Author: Zen, PANews
Traditional Web2 platforms are usually controlled by centralized companies, and the data and traffic value generated by users are aggregated and commercialized by the platform, making it difficult for users to directly gain value from their own content creation or interaction. According to the principles of "decentralization, user ownership and value consensus" emphasized by Web3, users' attention and content value should be directly controlled by the users themselves.
There are many projects in the Web3 industry that have tried to explore user sovereignty and value distribution, and Web3 consumer entertainment platform T-Rex is one of them. The project recently completed a $17 million Pre-Seed financing, with investors including Portal Ventures, Framework Ventures and Arbitrum Gaming Ventures.

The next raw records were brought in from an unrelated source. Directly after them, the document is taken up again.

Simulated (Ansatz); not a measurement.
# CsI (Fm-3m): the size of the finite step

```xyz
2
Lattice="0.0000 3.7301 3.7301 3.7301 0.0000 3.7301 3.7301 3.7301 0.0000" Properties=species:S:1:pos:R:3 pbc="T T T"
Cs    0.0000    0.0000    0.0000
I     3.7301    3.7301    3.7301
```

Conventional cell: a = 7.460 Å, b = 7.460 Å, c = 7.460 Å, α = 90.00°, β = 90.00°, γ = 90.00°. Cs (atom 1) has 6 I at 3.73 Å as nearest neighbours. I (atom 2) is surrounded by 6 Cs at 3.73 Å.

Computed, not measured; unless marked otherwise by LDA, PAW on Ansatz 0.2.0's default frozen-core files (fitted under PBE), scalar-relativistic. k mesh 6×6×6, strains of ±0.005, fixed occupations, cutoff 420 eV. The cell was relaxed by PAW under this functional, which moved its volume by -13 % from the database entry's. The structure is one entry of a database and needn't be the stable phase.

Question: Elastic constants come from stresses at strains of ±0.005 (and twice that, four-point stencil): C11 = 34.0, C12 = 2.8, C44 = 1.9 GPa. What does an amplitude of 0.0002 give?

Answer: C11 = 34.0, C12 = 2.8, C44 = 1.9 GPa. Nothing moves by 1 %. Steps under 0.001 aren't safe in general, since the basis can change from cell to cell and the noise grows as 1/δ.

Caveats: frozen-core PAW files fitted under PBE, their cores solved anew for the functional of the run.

T‑Rex is designed for consumer entertainment and content distribution. It is led by Everest Venture Group (EVG) and is committed to bringing mainstream Internet users and content creators into the Web3 ecosystem. Through the concept of "attention economy", it records users' interactive behaviors on social media and video platforms on the chain and gives cryptographic rewards, aiming to solve the "digital ghost town" phenomenon and "mercenary user" problems in the blockchain ecosystem.
Targeting the “attention engine” of ordinary consumers
The core goal of T‑Rex is to become the infrastructure of the Web3 attention layer: through browser plug-ins (Chrome extensions), the built-in distribution and incentive mechanism of the Web2 platform and the blockchain is realized, so that users can naturally obtain token rewards in the social, video and entertainment environments they are accustomed to. The user groups that T‑Rex targets are mainly ordinary consumer-level users, such as netizens who use social entertainment platforms such as YouTube, TikTok, and Twitter on a daily basis, as well as content creators, game players, etc. These groups have a high degree of participation in entertainment content.
The T‑Rex technology stack is built with the Nitro engine provided by Arbitrum Orbit. It inherits the advantages of Arbitrum's customizable chain, achieves ultra-high throughput, low latency and extremely low transaction costs, and meets the needs of consumer-level applications for instant response. Its core innovation is the Proof-of-Engagement (PoE) consensus mechanism: the platform uses browser plug-ins to covertly capture users' interactive behaviors on common social platforms, and generates privacy-protected on-chain proofs for behaviors such as likes, video watching, and content sharing, and automatically issues points and token rewards. This mechanism focuses on verifying and evaluating real user interactions, effectively distinguishing between real users and machine behaviors.
In order to improve the user experience, T‑Rex is designed with the concept of simplifying the process and lowering the threshold. Users only need to install the T‑Rex browser plug-in to continue browsing on commonly used social media and video websites. All interactions are automatically recorded and instantly exchanged for rewards, without manually creating wallets or understanding encryption technology. The plug-in is scheduled to be launched this summer. Its familiar interface makes users feel like they are using a normal Web2 platform, while completing Web3 chaining and reward distribution in the background. The platform also provides developers with comprehensive documentation, APIs and SDKs to simplify the development and access of consumer-grade dApps, and has established an incubation fund of approximately US$8 million to support ecosystem construction, technical resources and community operations.
In terms of security, T‑Rex introduces zkTLS (zero-knowledge transport layer security) technology to protect data privacy and achieve secure connection between Web2 content data and Web3 reward links. In addition, as a chain built on Ethereum ecological technology, T‑Rex inherits Ethereum's security and wide compatibility, and can be seamlessly integrated with mainstream wallets such as MetaMask and other Ethereum ecological protocols, facilitating cross-chain asset flow and development tool reuse.
Is token incentive + attention economy feasible?
There have been precedents for projects that target user attention and convert it into crypto rewards. The Brave browser, which has been online for several years, is a representative of such projects and is also considered an early explorer of the Web3 attention economy.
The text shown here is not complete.